A heterosexual couple with a twist

Nicole Capozziello

Lecturer in Gender Studies and author Helen Boyd delivered a talk and reading Monday, Feb. 18 to a hall jam-packed with students, faculty, and people from all over the area.
Following a reception in the Science Hall atrium, Associate Professor of Physics Megan Pickett introduced Boyd and her partner Betty Crow. Boyd and Crow took the stage at 7 p.m. and, over the next hour and a half, delighted and enlightened the crowd with their talk titled “Transgender Couples, Queer Heterosexuals, and Marriage Rights.”
The two met in New York City and one month into dating, Betty, then presenting as a man, told Boyd she occasionally liked to dress as a woman. Boyd and Crow, then an off-Broadway actor, began to go out together in drag sometimes.
As members of the artistic community living in New York, it was a fun thing to do — one that neither thought that much of at the beginning.
One night, on their way back from dinner out, Helen looked at her partner, then dressed as a woman, and realized how natural it seemed. It was at that time, which they now call the “Mexican Restaurant Moment,” that Betty’s transition became a reality.
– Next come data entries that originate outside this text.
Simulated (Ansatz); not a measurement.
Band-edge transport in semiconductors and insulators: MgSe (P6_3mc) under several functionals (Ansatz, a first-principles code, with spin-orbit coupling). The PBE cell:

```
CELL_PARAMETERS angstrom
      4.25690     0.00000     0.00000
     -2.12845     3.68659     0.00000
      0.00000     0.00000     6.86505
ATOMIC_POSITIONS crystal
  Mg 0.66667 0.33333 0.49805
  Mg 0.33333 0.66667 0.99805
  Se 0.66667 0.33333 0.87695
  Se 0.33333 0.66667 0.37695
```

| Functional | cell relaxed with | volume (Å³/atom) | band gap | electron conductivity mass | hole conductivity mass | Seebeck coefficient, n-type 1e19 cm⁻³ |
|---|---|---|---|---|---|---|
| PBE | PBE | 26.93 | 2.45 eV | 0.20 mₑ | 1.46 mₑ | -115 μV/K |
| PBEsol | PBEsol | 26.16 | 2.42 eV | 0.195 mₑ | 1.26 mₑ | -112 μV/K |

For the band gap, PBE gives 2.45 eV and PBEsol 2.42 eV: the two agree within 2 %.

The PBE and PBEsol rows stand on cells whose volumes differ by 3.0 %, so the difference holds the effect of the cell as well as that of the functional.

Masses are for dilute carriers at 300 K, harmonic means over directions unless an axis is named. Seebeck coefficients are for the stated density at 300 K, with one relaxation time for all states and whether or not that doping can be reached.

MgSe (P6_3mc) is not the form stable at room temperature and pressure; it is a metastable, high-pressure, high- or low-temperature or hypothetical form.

The couple was married in 2001 in the state of New York. They were married as a man and a woman, or as they put it, “A heterosexual couple with a twist,” but their submission to the institution of marriage was still an issue.
Queer friends criticized them for partaking in a corrupt institution that they couldn’t be part of. In the end though, they wanted the legal rights allowed through marriage and the chance to bring their family and friends together in celebration.
When Crow began to transition, Boyd had questions of her own about the ease of gender transition and couples like them “making it.” However, in the world of transgender literature and information, Boyd found almost no accounts of couples surviving a transition together and even fewer from the perspective of the partner.
Boyd began asking questions and doing a lot of research before writing her first book, which was published in 2003.
“I wrote ‘My Husband Betty’ to give couples like us more information,” said Boyd.
In the time following the publication of ‘My Husband Betty.’ Crow was living more as a female than a male. It was this experience that convinced Crow that she wanted to live as Betty full-time.
During her transition, Crow always made a point to keep everything in context: “After transitioning, a lot of people find that they’ve isolated themselves from their friends and family, lost their job. They find themselves in the middle of wreckage and realize they were the bomb.”
From the beginning, Crow made a point of transitioning as slowly as she could so her loved ones, particularly Boyd, could keep up with her. Both developed the philosophy of presenting themselves and being seen as a person first and above all else, as so much of what makes up our personalities is not gendered.
Crow’s transition did, of course, have its complications. Boyd, who had always considered herself heterosexual, found Crow’s transition harder for herself than she had anticipated. When in public, the two went from being a socially acceptable heterosexual couple to being perceived as a lesbian couple, a change that Boyd admitted took a while to adjust to.
Crow began transitioning socially a few years ago and since that time have spoken together at conferences and given book readings all over the U.S. Boyd wrote a second book titled “She’s Not the Man I Married: My Life with a Transgender Husband,” published in 2007, which she read from during her talk.
They will be celebrating their tenth anniversary this April.
When asked where they see themselves in 30 years, neither knows except that they hope to be there together.